Re: Detect when streaming replication stops streaming.

Anders Wegge Keller <wegge@xxxxxxxx> · Thu, 4 Oct 2018 23:06:30 +0200

On Thu, 4 Oct 2018 10:31:27 -0400
Keith Fiske <keith.fiske@xxxxxxxxxxxxxxx> wrote:

> Checking replication status from just the replica itself isn't that
> straight forward. This makes sense, though, since how is the replica
> supposed to know that it's behind if it doesn't compare itself to something
> else? PostgreSQL replication works by simply replaying the WAL stream from
> another database. When that WAL stream stops, the replication stops. This
> could be normal if the primary hasn't gotten any writes.
> 
> I wrote a brief blog post on monitoring replica lag:
> 
> https://www.keithf4.com/monitoring_streaming_slave_lag/
> 
> There is a query you can run on the replica, but as I said above and in the
> blog post, this can cause false positives when there's no writes on the
> primary. But if you're always supposed to be getting writes to the primary,
> it's the easiest method to check, and could even help indicate when there's
> a problem if your primary isn't getting writes as it should be. I highly
> recommend also monitoring your primary for byte lag as well, so you can at
> least know when the replica is throwing a false positive.
> 
> Another option would be, as you hinted, to watch the replica for expected
> recent data. But again, if there's no writes, it can cause false positives.
> So it's really not much different than just checking for the last WAL
> replay.

 I can see that I'm really overthinking things. Adding a table on the master
with a timestamp that's updated on a regular basis is enough to cover the
cases where I want the system to detect a lack of replication. Hat tip to
Fernando Souza, who made this suggestion in a mail that ended in my inbox,
rather than this list. And thanks for the blog post. 

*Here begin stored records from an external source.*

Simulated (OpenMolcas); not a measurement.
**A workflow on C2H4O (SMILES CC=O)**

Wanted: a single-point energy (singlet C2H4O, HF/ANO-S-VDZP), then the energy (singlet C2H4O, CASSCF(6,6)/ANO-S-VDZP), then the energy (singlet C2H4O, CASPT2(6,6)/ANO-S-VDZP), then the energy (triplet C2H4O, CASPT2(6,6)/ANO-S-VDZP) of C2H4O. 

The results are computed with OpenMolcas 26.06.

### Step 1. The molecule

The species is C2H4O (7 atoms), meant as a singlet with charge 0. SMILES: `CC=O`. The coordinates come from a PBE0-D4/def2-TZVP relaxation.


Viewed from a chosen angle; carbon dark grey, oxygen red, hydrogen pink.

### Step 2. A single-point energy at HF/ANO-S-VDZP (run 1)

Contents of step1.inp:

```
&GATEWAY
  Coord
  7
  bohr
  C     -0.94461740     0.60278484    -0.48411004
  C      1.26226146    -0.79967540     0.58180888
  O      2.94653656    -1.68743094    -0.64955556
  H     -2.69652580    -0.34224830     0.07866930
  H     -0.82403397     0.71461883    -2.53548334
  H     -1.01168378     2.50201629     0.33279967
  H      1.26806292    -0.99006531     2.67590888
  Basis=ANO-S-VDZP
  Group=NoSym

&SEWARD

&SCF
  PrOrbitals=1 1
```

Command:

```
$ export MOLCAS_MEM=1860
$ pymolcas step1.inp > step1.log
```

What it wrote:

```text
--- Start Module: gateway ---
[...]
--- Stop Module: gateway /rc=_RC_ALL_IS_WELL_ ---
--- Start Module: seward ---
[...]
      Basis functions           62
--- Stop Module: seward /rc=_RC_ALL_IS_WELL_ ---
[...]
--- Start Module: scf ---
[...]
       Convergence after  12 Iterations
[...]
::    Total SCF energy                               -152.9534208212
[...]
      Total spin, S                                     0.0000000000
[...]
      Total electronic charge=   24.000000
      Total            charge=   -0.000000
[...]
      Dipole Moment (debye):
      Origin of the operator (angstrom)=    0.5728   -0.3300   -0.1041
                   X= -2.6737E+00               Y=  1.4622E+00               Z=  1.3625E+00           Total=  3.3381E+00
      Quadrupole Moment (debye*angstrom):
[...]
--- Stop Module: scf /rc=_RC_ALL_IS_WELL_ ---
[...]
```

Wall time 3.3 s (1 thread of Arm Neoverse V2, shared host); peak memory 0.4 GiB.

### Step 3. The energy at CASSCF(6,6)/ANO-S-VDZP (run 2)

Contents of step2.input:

> If you're worried about the replica falling behind due to network outages
> or something similar, I recommend looking into WAL shipping in addition to
> streaming replication. 

 If the systems are offline for long enough that the 10 WAL segments it's
configured to keep presently have rolled over, they're about three days out
of touch, and in a situation where it's a lighter network load to restart
from a fresh backup. 

> If postgres doesn't get a successful run result from
> the archive_command, it keeps the WAL file around until it does. You will
> have to monitor for disk space usage issues on the primary if it backs up
> too much. 

 The system we're replacing here was originally deployed on IBM 330 servers
in 1999. With modern server hardware, we're so ridiculously overprovisioned,
that we could keep at least a year of WAL around, before reaching 50% disk
use. So resource usage is luckily not one of the things I have to worry
about :)

...

> If you're able to upgrade to 9.4, postgres did introduce replication slots
> to help the primary actually be aware of the state of its replicas and keep
> WAL files around automatically until all its replicas are caught up. While
> 9.2 is the default version of PG that comes with Redhat/CentOS, the
> community does provide repositories with more recent rpm versions.
> https://www.postgresql.org/download/linux/redhat/  I would highly recommend
> looking into this since Redhat is not going to be updating their default
> version for a very long time.

 I'll take a look at 9.4 for when we make the next iteration of our "Base"
OS Media. With the present project, however, I'm stuck with what's in RHEL
7.5 And even going there was a sort of emergency deal because of hardware
incompatibilities. 

Thank you very much for taking your time to answer my question. I can see I
still have much to learn, when thinking about databases in this context. And
my apologies if I sound hostile towards your suggestions above. I value
them, but I also want to explain why some of them are impossible to follow.

-- 

//Wegge